GitHub Events
Cairn can push branches, create PRs, and show live CI status without you switching to a browser. This requires connecting to GitHub through a GitHub App.
What's a GitHub App?
A GitHub App is GitHub's mechanism for granting repository access to external tools. Unlike personal access tokens (which only work for outbound API calls), GitHub Apps can also receive webhooks—letting Cairn know when CI finishes, reviews come in, or PRs get merged.
When you connect GitHub in Cairn, you create your own GitHub App (named something like "Cairn a7b3c9d1"). The private key downloads during setup and stays on your machine, encrypted at rest. You're not granting access to "Cairn" as a service, you're granting access to your specific installation and nothing else.
Your Keys, Your Data
Cairn generates two separate keypairs:
Relay keypair — Used to claim and secure your relay channel. The public key establishes your anonymous channel on the relay server. The private key stays on your machine and decrypts any events stored while you were offline.
GitHub App keypair — Downloaded when you create your GitHub App. This is what allows Cairn to authenticate as your app and interact with your repositories.

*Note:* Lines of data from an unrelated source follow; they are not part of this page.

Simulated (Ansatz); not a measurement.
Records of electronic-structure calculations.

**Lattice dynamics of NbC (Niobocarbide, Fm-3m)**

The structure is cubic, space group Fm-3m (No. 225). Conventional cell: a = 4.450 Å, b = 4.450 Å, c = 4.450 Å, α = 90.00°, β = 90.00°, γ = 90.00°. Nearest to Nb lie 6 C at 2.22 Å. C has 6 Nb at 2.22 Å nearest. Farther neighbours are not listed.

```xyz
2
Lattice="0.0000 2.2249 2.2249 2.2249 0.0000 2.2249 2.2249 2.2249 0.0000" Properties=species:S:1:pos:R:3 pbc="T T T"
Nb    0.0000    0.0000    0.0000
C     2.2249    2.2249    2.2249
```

Both private keys exist only on your machine. There are no copies anywhere else.
Technical Details
Relay encryption uses X25519 key exchange with XSalsa20-Poly1305 authenticated encryption (NaCl sealed boxes)—the same approach used by Signal and age.
How the Relay Works
Receiving webhooks on a desktop app requires exposing a public endpoint—doable, but inconvenient. The relay server handles this for you.
Initial setup:
- On first launch, Cairn generates your relay keypair
- Cairn connects to
relay.cairn.computerand claims an anonymous channel, locked with your public key - When you create your GitHub App, its webhook URL points to your relay channel
- Now GitHub knows where to send events—your channel is the "mailbox"
When events arrive:
- If you're connected: The relay forwards events immediately via WebSocket. Nothing is stored.
- If you're offline: The relay encrypts the event with your public key and holds it in your mailbox. When you reconnect, Cairn fetches, decrypts, and acknowledges events (triggering deletion on the relay).
The relay is intentionally minimal. It can't read your events (they're encrypted with your key). It doesn't know who you are (channels are anonymous). It just routes webhooks to desktop apps.